Opinion
The road to Obasanjo’s farm is littered with woes
(A reporter’s diary published in Nigerian Tribune)
John Awe here recounts his experience on his way to the site of Bellview flight 210 crash recently. It is the route to President Olusegun Obasanjo’s farm as well.
Late visitors to the site of the Bellview Flight 210 crash at Lisa Igbore village in Ifo Local Government of Ogun State would take it for granted that it would be an easy task. Everyone knows the place now. The road has been charted. All should be smooth and easy. Right? Wrong.
While late visitors to the site no longer have to contend with the confusion of the best route there, they will still find that accessing the site of the crash remains one of the most unpleasant experiences one can undertake in the course of a day’s work.
To begin with, anyone going to the Lisa Village site of the crash from Lagos have to first tackle one of the most notoriously chaotic routes in Lagos, Lagos-Ogun State express way. This, in case you do not know, is one of the traditional routes of Lagos ‘ traffic menace, otherwise called Molue. It is the route that commands the presence of the most reckless danfo drivers that Lagos State can boast of.
Throw in the continuous milling of pedestrians around the major bus stops along the route, especially Iyana Ipaja, factor into the riotous equation the reckless okada riders, and sprinkle a few private motorists who struggle to match the commercial drivers madness for madness, strength for strength, noise for noise and what you have is a living nightmare.
If a comparative study of the blood pressure levels of people living in various parts of Lagos were to be carried out, those living along this route will emerge tops.
The road leads to President Olusegun Obasanjo’s Ota farm interestingly. But it also leads to frustration and despair, especially if you take it during the rush hours. The President does not know that. He flies.

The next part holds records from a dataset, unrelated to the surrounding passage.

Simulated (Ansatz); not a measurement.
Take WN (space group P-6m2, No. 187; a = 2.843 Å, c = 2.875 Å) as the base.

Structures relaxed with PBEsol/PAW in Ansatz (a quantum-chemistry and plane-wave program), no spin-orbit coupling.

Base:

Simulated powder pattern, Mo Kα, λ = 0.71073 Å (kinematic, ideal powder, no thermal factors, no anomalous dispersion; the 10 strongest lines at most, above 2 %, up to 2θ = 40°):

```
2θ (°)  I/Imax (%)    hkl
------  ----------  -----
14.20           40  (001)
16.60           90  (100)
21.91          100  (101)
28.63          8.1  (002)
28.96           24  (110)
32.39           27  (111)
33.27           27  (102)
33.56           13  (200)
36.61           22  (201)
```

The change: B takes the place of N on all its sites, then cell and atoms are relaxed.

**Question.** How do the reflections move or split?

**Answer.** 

While the rush hours pose the greatest headache, delaying your trip till the office workers have departed is no guarantee that you will have a smoother, swifter journey through this chaotic route. What helps is the presence of traffic police personnel at the trouble spots, particularly the T-junctions at Ijaiye.
For me choosing to wait till the traffic had reduced was a mistake on Thursday November 3 2005 . A brief shower earlier in the day had sent all the traffic wardens off the road. That was the invitation the commercial drivers and other motorists needed to turn on their worst behaviour.
Many motorists unwilling to wait for the slow moving traffic lunched into the opposite lanes facing coming vehicles. From Obadeyi Bus stop, Ijaye, about one kilometer from Meiran, three queues of vehicles facing each other had formed, with no further room for any vehicle to move forward or backward.
It would appear stupid to a foreigner or a visitor how that situation could happen in a road as wide as that. But those who know the area said it happens regularly any time the traffic wardens are not there.
Some police men who arrived at the scene looked on helplessly. Some drivers shut down their car engines and stood with their chins on their hands beside their vehicles.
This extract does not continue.